ArthurBrussee / brush

3D Reconstruction for all
Apache License 2.0
1k stars 26 forks source link
gaussian-splatting graphics reconstruction

Brush - universal splats

https://github.com/user-attachments/assets/b7f55b9c-8632-49f9-b34b-d5de52a7a8b0

Brush is a 3D reconstruction engine, using Gaussian splatting. It aims to be highly portable, flexible and fast. 3D reconstruction should be accessible to everyone!

Brush works on a wide range of systems: macOS/windows/linux, AMD/Nvidia cards, Android, and in a browser. To achieve this, it uses WebGPU compatible tech, like the Burn machine learning framework, which has a portable wgpu backend. This project is currently still a proof of concept, and doesn't yet implement the many extensions to gaussian splatting that have been developed, nor is performance optimal yet.

Try the (experimental) web demo chrome logo

NOTE: This only works on desktop Chrome 129+ currently (Oct 2024). Firefox and Safari are hopefully supported soon, but currently even firefox nightly and safari technical preview do not work

Features

The demo can load pretrained ply splats, and can load datasets to train on. Currently only two formats are supported. A .zip file containing:

While training you can interact with the scene and see the training dynamics live, and compare the current rendering to training / eval views as the training progresses.

Web

https://github.com/user-attachments/assets/4c70f892-cfd2-419f-8098-b0e20dba23c7

Rerun

https://github.com/user-attachments/assets/f679fec0-935d-4dd2-87e1-c301db9cdc2c

While training, additional data can be visualized with the excellent rerun. To install rerun on your machine, please follow their instructions. Open the ./brush_blueprint.rbl in the viewer for best results.

Mobile

https://github.com/user-attachments/assets/d6751cb3-ff58-45a4-8321-77d3b0a7b051

Training on a pixel 7

Why

Machine learning for real time rendering has a lot of potential, but most popular ML tools don't align well with it. Rendering requires low latency, usually involve dynamic shapes, and it's not pleasant to attempt to ship apps with large PyTorch/Jax/CUDA deps calling out to python in a rendering loop. The usual fix is to write a seperate training and inference application. Brush on the other hand, written in rust using wgpu and burn, can produce simple dependency free binaries, and can run on nearly all devices.

Getting started

Install rust 1.81+ and run cargo run or cargo run --release. You can run tests with cargo test --all. Brush uses the wonderful rerun for additional visualizations while training. It currently requires rerun 0.19 however, which isn't released yet.

Windows/macOS/Linux

Simply cargo run or cargo run --release from the workspace root.

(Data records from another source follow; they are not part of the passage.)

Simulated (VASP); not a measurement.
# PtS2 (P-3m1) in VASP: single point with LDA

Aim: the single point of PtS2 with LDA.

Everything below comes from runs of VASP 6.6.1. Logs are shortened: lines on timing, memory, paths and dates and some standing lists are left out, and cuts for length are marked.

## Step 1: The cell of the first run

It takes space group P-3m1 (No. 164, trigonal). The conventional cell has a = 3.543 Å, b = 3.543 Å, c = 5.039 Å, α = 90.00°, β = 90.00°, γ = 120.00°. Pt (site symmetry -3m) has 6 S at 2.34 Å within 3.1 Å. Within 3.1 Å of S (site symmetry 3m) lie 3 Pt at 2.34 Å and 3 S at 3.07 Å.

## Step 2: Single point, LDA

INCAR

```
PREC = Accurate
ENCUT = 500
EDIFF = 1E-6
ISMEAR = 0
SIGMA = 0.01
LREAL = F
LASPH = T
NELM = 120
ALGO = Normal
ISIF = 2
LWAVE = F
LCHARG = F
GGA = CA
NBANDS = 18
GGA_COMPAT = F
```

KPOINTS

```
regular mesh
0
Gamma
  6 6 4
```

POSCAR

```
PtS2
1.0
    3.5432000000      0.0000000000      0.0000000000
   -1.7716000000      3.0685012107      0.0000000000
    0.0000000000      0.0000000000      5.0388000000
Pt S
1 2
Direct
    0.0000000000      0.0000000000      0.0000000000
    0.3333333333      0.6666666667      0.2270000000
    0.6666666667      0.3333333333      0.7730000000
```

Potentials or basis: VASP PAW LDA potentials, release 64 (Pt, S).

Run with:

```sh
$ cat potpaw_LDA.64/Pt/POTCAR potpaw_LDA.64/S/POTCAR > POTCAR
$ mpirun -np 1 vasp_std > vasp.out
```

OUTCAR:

Note: Linux has not yet been tested but should work. Windows works well, but does currently only works on Vulkan.

Web

This project uses trunk to build for the web. Install trunk, and then run trunk serve or trunk serve --release to run a development server.

WebGPU is still a new standard, and as such, only the latest versions of Chrome work currently. Firefox nightly should work but unfortunately crashes currently.

The public web demo is registered for the subgroups origin trial. To run the web demo for yourself, please enable the "Unsafe WebGPU support" flag in Chrome.

Android

To build on Android, see the more detailed README instructions at crates/brush-android.

iOS

Brush should work on iOs but there is currently no project setup to do so.

Technical details

Brush is split into various crates. A quick overview of the different responsibilities are:

Kernels

The kernels are written in a "sparse" style, that is, only work for visible gaussians is done, though the final calculated gradients are dense. Brush uses a GPU radix sort based on FidelityFX (see crates/brush-sort). The sorting is done in two parts - first splats are sorted only by depth, then sorted by their tile ID, which saves some sorting time compared to sorting both depth and tile ids at the same time.

Compatibility with WebGPU does bring some challenges, even with (the excellent) wgpu.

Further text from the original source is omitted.